Oldest historical sources, we came across dates back to the 18th century of Turkic peoples who visited the New World from various parts of the Russian Federation (as it is known at the present), Central Asian Republics and Turkey. Some elected to stay here, looking for new opportunities, and assimilated into the society, most returned home, because they felt home-sick, or could not agree with the prevailing life-style, or for some such reason.
In the beginning of the 1900’s, most of such visitors arriving in New York in larger numbers, and having settled in the metropolitan area began uniting under one roof. From this newly-formed solidarity was born the idea to officially establish a community here, thus the Moslem Unity Association, Inc., was created, and the subject Certificate of Incorporation was signed on March 15, 1927 by the-then Secretary of State, Robert Moses, who later was to become “The Master Builder,” who is credited with so many monumental projects in New York State. Among the principles adopted behind the formation of this new society by the original membership, consisting of Tatars, Bashkorts, Turks, Kazakhs, Uzbeks, Karachai, Circassians, and others, were the need to maintain the common language and religious traditions, civilization and customs in this new adopted homeland.
Based on the same ideals and principles, the association underwent name changes twice – the first, to the American Islamic Association, Inc. on November 4, 1964, and then to its present status as the American Tatar Association, Inc., effective March 21, 1974. The building in College Point, New York, where the community celebrates the national and religious holidays, and other significant days and evenings, since opening its doors on August 20, 1968, has hosted many guests from different spheres in Tatarstan, Bashkortostan, Uzbekistan, Turkey, Australia, Finland, Japan and other parts of the world, where our peoples are located.

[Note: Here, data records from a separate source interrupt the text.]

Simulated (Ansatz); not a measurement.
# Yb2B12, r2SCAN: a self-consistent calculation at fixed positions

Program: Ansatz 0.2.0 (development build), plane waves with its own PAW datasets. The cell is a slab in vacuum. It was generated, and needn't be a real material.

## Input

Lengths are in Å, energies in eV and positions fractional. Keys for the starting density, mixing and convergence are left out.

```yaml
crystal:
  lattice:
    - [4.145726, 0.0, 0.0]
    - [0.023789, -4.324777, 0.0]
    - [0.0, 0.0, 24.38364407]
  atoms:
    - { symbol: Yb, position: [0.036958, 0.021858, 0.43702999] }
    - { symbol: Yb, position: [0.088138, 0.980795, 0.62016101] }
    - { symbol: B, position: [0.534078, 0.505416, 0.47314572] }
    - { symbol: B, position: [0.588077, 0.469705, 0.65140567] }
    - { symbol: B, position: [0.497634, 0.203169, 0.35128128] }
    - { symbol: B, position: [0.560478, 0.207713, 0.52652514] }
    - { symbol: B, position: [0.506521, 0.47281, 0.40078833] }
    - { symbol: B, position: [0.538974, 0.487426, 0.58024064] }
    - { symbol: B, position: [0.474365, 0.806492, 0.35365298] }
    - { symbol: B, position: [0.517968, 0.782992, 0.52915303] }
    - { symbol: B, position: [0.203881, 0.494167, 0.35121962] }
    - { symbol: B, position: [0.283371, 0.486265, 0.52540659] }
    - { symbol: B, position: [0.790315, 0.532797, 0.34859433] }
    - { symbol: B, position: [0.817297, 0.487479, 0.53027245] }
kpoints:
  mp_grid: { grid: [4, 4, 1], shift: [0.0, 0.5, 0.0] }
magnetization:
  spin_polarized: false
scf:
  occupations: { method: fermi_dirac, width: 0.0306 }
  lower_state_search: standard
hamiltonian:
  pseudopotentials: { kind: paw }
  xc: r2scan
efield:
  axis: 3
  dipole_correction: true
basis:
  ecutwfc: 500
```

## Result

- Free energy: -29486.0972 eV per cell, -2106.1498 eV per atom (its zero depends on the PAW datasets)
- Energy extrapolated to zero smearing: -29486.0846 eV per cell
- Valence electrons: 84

Following the days and years after World War II, there was an influx of these and other minorities into the country and particularly the metropolitan area, which increased the numbers of some of the member communities to such levels, that they elected to form new sister-societies elsewhere in the Tri-State Region under their own names. There is an ongoing friendly and mutually-enriching relationship established not only among these communities in the metropolitan area, but also between the ATA and those in San Francisco, Washington, D.C. area, Montreal, and even those in Turkey, Finland, Germany, Australia, Japan and others.